By Cana Donovan
I didn’t apply to university because I wanted to hear things I already knew. I applied because I knew I had a lot to learn. I applied because I knew a university campus was a place where my views and opinions would be challenged and examined. And they have been. I am astonished by students on this campus who can’t bear to have their ideas challenged. Shouldn’t new, or different ideas be approached with an open mind, rather than silenced? As a pro-lifer, I am excited to welcome a scholarly debate about abortion on UVic’s campus. All the activism that Youth Protecting Youth does is aimed at creating open dialogue about an issue that often leaves a trail of pain in its wake. Our wish is that students are encouraged to talk about something that is usually hidden from view, despite its relevance. I’m always happy to have a respectful conversation with those whom I disagree with. I don’t worry that someone will have the chance to lay out the pro-choice ideology, and I do not see Dr. Kluge’s generous gift of his time to engage in debate as a threat to my worldview.

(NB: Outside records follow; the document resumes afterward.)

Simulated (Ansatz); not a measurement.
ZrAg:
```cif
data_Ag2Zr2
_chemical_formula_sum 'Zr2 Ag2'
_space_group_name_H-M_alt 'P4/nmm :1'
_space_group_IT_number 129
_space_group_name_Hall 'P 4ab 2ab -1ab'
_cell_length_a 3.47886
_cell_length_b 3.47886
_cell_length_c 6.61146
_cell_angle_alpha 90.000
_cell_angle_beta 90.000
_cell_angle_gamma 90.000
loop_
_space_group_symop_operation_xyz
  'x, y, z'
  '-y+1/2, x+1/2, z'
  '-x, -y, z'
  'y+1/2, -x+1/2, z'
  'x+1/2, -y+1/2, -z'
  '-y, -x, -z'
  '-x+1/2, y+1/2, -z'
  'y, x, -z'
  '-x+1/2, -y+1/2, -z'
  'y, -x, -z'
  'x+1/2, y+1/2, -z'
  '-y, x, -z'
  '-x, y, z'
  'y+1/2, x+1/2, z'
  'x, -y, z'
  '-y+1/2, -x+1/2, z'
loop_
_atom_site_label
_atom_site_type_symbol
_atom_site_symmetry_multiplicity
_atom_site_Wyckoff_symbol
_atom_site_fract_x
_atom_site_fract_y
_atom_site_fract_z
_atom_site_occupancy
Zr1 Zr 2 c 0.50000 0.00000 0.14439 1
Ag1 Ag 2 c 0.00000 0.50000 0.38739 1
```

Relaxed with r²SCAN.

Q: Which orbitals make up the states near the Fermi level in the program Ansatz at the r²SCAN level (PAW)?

There’s been an impressive number of level-headed students who recognize that debate should be welcomed at a university campus, who ultimately wish to learn, with an open mind and heart. Sadly, these students tend to get overrun by those who do see a balanced representation of both sides as a threat. If a person is entirely secure in their personal ideology, then a respectful conversation should pose no problem to them. In fact, allowing the other side time to speak can do nothing but reveal the flaws in their reasoning. When people are so desperate to hinder pro-lifers from speaking at all, it reveals an inner insecurity: that, if allowed to speak, the pro-life position may actually hold water. It’s the equivalent of two children fighting and when one child realizes they’re losing the argument, they slap their hands over their ears and shout “La-la-la, I can’t hear you! Only in this case, the “children” are university students, adults, bearing angry signs, and with words a lot more vicious than “la-la-la.” It took less than one day of advertising for the debate before our club members were threatened with lynching, which was somehow put forth as the action of the progressive and the tolerant.
A university should be a place where a wide range of issues can be debated. The event that will be held November 14th seeks to foster an intelligent, informed, and open campus-wide debate. Children may throw as many tantrums as they like, in the end, there’s no space for them on a university campus.